In response to:

Free Speech & the Menace of Hysteria from the May 29, 2008 issue

To the Editors:

In his excellent essay “Free Speech and the Menace of Hysteria” [NYR, May 29], Jeremy Waldron shows how, in the United States over the last two hundred years, the state came to be viewed as sufficiently stable that it “did not need the support of the law against the puny denunciations of the citizenry.” To subject the state to “free trade in ideas” is by now seen as carrying little risk and as having considerable advantages for democratic rule. Next, Professor Waldron argues that the case is not parallel for vulnerable minorities—such as, in our society today, Muslims from Asia or Latinos in the Southwest. Here the hate speech that might appear in the marketplace can bring grievous and irreparable harm, and perhaps should be restricted by law.

I applaud Waldron’s distinction between the state and vulnerable groups of citizens. As targets of harsh words, the two indeed present different cases. But the same distinction of state and citizenry raises another question that Professor Waldron does not address, and I wish he would.

If hate speech against vulnerable citizens is to be curbed, to whom should society hand over the precious power to do the curbing? The weak and vulnerable, by definition, are not in a position to exercise this power themselves. Someone else must do it “for” them. But that strikes me as dangerous. How can one set up an authority that will always be immune from abuse of the power to curb speech? (How littered is the twentieth century with examples of political authorities speaking for the “masses,” the “Volk,” the “silent majority,” and so on, but somehow confusing, along the way, their own interests with the welfare of the spoken-for?) When I lived in China in the 1980s, and political campaigns were lumping dissidence together with pornography (both were “obscene,” after all), I gained a new appreciation of the fact that the First Amendment to the US Constitution is expressed as a double negative. It does not say there shall be free speech, as if this were something that Congress is granting, or could grant; it says of Congress itself that there shall be “no…abridging” of free speech.

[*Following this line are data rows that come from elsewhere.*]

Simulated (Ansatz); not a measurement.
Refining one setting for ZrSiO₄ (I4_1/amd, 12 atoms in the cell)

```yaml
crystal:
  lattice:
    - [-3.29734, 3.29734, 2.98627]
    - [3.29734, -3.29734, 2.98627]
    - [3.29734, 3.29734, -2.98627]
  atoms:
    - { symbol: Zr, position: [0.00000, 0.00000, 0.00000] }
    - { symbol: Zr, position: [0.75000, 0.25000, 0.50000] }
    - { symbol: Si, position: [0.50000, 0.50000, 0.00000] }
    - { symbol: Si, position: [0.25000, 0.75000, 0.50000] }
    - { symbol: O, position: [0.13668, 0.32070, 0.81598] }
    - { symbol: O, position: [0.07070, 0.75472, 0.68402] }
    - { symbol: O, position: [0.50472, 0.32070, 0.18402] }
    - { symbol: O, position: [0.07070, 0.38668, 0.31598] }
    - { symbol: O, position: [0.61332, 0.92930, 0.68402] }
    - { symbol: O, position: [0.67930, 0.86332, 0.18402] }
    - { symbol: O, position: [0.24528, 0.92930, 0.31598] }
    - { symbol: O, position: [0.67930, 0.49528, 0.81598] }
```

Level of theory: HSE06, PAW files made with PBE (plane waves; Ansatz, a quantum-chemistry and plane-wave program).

One might hope that an independent judiciary could be the answer. But Professor Waldron himself explains that US progress toward eliminating penalties for seditious speech has not been due to “the heroic actions of the judiciary.” Hence he leaves me on the horns of a dilemma. Yes, he is right that the vulnerable need protection from hate speech; but on the other hand, all of society needs protection from possible abuse of power by those delegated to do the protecting. We don’t want the cure to be worse than the illness.

Perry Link

Professor of East Asian Studies

Princeton University

Princeton, New Jersey

Jeremy Waldron replies:

I thank Perry Link for his thoughtful letter and I am grateful to have the opportunity to address the question of how hate speech prosecutions might be handled and limited in a society that did not regard laws prohibiting public expressions of racial or religious hatred as unconstitutional. The UK’s public order legislation (incorporating the 2006 Racial and Religious Hatred Act) provides a helpful model.

First, no prosecution for an offense under the legislation may be brought without the consent of the attorney-general. This is an unusual requirement. It is understood that the attorney-general would exercise this power in a cautious and nonpartisan manner (as he or she is required to exercise many other powers under statute), and that prosecutions would be undertaken only in the most egregious cases.

Secondly, the act provides explicitly that nothing in it

shall be read or given effect in a way which prohibits or restricts discussion, criticism or expressions of antipathy, dislike, ridicule, insult or abuse of particular religions or the beliefs or practices of their adherents, or of any other belief system or the beliefs or practices of its adherents, or proselytizing or urging adherents of a different religion or belief system to cease practicing their religion or belief system.

The purpose of this language is to isolate public expressions of hatred as a distinct and extreme phenomenon, to distinguish between hatred of persons and opposition to institutions and doctrines, and to insist that free speech remains as a general background principle, to which the ban on public expressions of racial or religious hatred is a discrete though necessary exception. (Also Article 10 of the European Convention on Human Rights remains important in this regard in patrolling the limits of hate speech laws.)

Thirdly, the English legislation provides a number of defenses against prosecution: that the words were used in a private dwelling and the accused had no reason to believe that anyone outside would hear them, or that the accused did not intend to stir up racial hatred and was not aware that his words might have this effect, are both full defenses.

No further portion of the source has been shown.